The Great Lakes Program at the University at Buffalo is offering two "Stream Restoration and Design" workshops, taught by instructors from UB, the U.S. Army Corps of Engineers, The Nature Conservancy and Ecology and Environment, Inc.

The workshop "Riverine Ecosystem Restoration," will be held June 27 through July 1, and will provide an overview of natural stream restoration techniques. It will focus on the physical makeup of riverine ecosystems, including analysis of sediment transport, vegetation, hydraulics and fluvial geomorphology -- how land is formed by running water.

"Innovative Bioengineering Methods and Planting Techniques to Enhance Streams and Riparian Areas," will be held July 11 through July 15 and will focus on understanding native plant communities and invasive exotics, with instruction in bioengineering planting methods and demonstrations.

The workshops will be held from 8 a.m. to 5 p.m. in 414 Bonner Hall on UB's North Campus and at five stream-restoration sites throughout the area. Cost is $1,250 per workshop or $2,000 for two workshops. Participants can earn continuing education credits for Professional Engineer licensure requirements. To register, go to http://www.eng.buffalo.edu/glp/events/summer2005.htm or call 645-2768, ext. 1106.

"The workshops will focus on how engineering techniques can be used to replicate the way nature restores and preserves its streams," says workshops coordinator Joseph Atkinson, Ph.D., director of UB's Great Lakes Program. "The idea is to bring perturbed water systems back to their natural state."

According to Atkinson, UB's Department of Civil, Structural and Environmental Engineering soon may develop a graduate-level program in stream restoration.
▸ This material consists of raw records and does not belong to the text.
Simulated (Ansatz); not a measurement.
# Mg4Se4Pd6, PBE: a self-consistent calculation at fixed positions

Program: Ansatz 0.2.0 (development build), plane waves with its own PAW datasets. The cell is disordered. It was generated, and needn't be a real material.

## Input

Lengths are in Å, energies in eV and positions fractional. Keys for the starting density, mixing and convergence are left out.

Western New York is an ideal area to focus on stream restoration, according to workshop instructor Dave Derrick, a research hydraulic engineer at the U.S. Army Corps of Engineers Research and Development Center in Vicksburg, Miss.

"This area has great varieties of waters and wetlands, but many are not functioning properly and need anywhere from some rehabilitation to complete restoration of the stream and riparian corridor," he says.